Unity Technologies – We Want to Believe

Unity Technologies is one of our favorite companies. They are an important part of the gaming ecosystem, and we like games. They went public last month and reported their first earnings yesterday. We probably should have done a write-up for their IPO, but by just covering the earnings we save us (and you) from a 30-page Initiation report.

Unity makes tools for software developers building applications that use a lot of graphics. We phrase this obtusively for a reason, but in plain English, they make tools for game developers.

They started life designing “physics engines” for games. Coding gravity into a game is boring, most developers would rather spend their time designing guns and armor and outfits. Unity solved this by writing the code that makes games seem like they have coherent laws of physics. And then they added all kinds of other things of top of that. Developers take those tools and build their own designs and game logic on top. They are a tremendous time saver. Today, Unity is the most widely used gaming tool suite for mobile applications. Over 5 billion apps with their code inside get downloaded every month. They are strongest in mobile games, while their competitor Epic Games, has an equally formidable share in console and PC games.

Unity operates two main business lines – “Create” and “Operate”. Create are tools that help developers build games. Operate are tools that help developers monetize – mostly tools that help developers monitor user behavior and sell ads accordingly (yes, we are oversimplifying). The Create business charges on a usage basis, Operate operates largely through a revenue share model.

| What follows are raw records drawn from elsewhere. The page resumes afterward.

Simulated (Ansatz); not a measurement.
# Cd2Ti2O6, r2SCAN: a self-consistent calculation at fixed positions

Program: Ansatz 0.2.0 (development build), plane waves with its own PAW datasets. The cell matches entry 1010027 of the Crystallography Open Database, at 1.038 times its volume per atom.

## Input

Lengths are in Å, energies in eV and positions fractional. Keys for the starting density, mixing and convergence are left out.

The Unity story is really fascinating. Their strategic premise holds that we are moving ever more communications online to digital formats and companies will increasingly need advanced, “3D” graphical tools to communicate more effectively. Unity has created that platform, and has distributed it incredibly widely to developers. They are now attempting to expand their accessibility to other customer pools. In their investor materials they talk a lot about how non-gaming customers are using Unity to design things like construction blueprints and cars. And on the call, they talked about eventually making these tools widely usable for the average consumer looking to beef up their TikTok videos and other social posts. We find this a truly compelling vision. This could be an incredibly important platform for the future.

But then there are the numbers. For the quarter, they reported a loss per share of ($0.09) on $201 million of revenue, comfortably ahead of expectations of $187 million and ($0.15). They guided to revenue of $202 million and a loss per share that we (roughly) calculate at ($0.13), this is slightly better than consensus of $196 million and ($0.16). Good results, but not a blow-out.

The bigger question is why aren’t they making more money. This is a company that is so deeply embedded in the mobile gaming ecosystem that Apple demonstrated its latest chip with a demo showing it running Unity. (And probably more significant, it means that Unity got to see Apple silicon long in advance of almost anyone else. Apple doesn’t lift the veil for many.) But in their 14 years of existence, they have never generated a profit, or even positive cash flow.

There is a perfectly reasonable explanation for this. If the opportunity is as massive as the company paints it, then they should absolutely be investing to capture as much of that potential for as long as the capital markets will tolerate. And with the stock trading at 40x Revenue that tolerance is pretty close to infinite right now.

So the question is how do they get to profitability. And here is where a few more doubts seep in. Their revenue is growing nicely, and they just raised prices a bit, but on the call expressed a deep unwillingness to raise prices again. We suspect that they can raise prices a bit, but only to a point. They are already capturing a large share of developers. So to grow their value they have to either get more non-gaming customers on board, or find more ways to capture value with additional services to existing customers.

On the call, an analyst asked about all this – why is Unity’s “take rate” so low. The analyst implied that this is a common question among many investors. Their answer was that they have a strategy to increase this monetization per customer, but that it will take many years to build.

The good news is that investors will be able to track some of this. The company gives out a fair amount of information about its number and monetization of customers. We will not get into all of these now, but can revisit them in the future. The bad news is that this remains a fairly intangible solution to a tangible reality.

Our take is that the stock is actually a buying opportunity for the short term, the near-term trends continue to work in its favor. However, the longer-term question remains open.

We have followed Unity for a long time and really like their story. We play a lot of their games. And we buy into the strategic vision of a more graphical future. That being said, there a lot of worries beyond that fundamental under-monetization – competition, gaming platform power and the very unproven notion that non-gaming customers will adopt Unity’s technology.

Deep down in our hearts, we want to believe. But in our heads, we are not quite there yet.